Re: [sinhala-technical] hunspell-si

SourceForge Headquarters 1320 Columbia Street Suite 310 San Diego, CA 92101 +1 (858) 422-6466

Hi Sandaruwan,

1) I did the following:

iconv -f UTF-16 -t UTF-8 $src | awk '{print $1}' | LANG=si_LK.UTF-8 sort
-u -k 1 > $dst

affixcompress $dst 2> /dev/null

2) I noted you added the following:
--------------------------------------
SET UTF-8

TRY ්ාෘුැූෑිීෙ

REP 25
REP න ණ
REP ණ න
REP ල ළ
REP ළ ල
REP ස ෂ
REP ෂ ස
REP ස ශ
REP ශ ස
REP ච ඡ
REP ඡ ච
REP බ භ
REP භ බ
REP ද ධ
REP ධ ද
REP ර් ්‍ර
REP ට ඨ
REP ඨ ට
REP ක ඛ
REP ඛ ක
REP ඩ ඪ
REP ඪ ඩ
REP ඉ ඊ
REP ඊ ඉ
REP ප ඵ
REP ඵ ප
--------------------------------------
Does that complete the steps from UCSC word list file to the dictionary?

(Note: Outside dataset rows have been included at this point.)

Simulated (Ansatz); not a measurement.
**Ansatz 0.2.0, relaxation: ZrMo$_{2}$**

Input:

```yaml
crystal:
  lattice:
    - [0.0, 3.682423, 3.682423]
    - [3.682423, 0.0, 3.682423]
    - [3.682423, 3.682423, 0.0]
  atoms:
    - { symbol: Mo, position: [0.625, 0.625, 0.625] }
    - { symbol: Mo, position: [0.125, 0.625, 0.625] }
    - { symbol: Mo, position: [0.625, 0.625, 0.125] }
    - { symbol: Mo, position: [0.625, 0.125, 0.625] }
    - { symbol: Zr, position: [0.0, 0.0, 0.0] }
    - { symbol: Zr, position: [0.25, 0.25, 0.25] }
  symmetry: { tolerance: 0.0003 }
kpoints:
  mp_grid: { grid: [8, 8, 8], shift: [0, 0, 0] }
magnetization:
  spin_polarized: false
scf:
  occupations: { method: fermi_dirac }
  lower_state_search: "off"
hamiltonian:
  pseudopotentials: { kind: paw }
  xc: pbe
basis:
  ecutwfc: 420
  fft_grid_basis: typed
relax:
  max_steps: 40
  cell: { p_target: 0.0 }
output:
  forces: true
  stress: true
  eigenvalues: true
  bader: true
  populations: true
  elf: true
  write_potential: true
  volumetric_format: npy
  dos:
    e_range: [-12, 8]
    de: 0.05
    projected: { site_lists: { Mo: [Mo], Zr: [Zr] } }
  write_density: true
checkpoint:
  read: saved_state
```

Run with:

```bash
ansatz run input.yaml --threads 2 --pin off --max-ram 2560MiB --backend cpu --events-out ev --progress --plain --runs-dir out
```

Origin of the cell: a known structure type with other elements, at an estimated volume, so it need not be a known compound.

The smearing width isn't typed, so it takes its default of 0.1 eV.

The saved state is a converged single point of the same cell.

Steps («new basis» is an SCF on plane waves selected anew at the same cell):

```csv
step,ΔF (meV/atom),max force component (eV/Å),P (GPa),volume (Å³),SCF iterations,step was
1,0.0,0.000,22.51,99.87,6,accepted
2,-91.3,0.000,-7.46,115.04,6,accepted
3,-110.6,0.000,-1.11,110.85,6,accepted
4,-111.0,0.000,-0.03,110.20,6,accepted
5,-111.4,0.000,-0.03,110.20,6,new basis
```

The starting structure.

3) Were you able to determine the license under which the UCSC word list
is distributed? The word list license would impact your right to
distribute a derived work.

cya,
#

On Thu, 2012-08-23 at 14:07 +0530, Sandaruwan Gunathilake wrote:
> I just took a look into the file. I can remember it used to be a
> SQLite (or it might have been some other word source). The new file
> seems to be UTF-16 Little Endian. You can simple convert it using
> "iconv".
> 
> 
> iconv -f 'UTF-16LE' DistinctWords.txt
> 
> On Thu, Aug 23, 2012 at 12:35 PM, Harshula <har...@gm...> wrote:
>         The UCSC word list isn't in sqlite format, right?
>         
>         DistinctWords.txt: DBase 3 data file with memo(s) (3211273
>         records)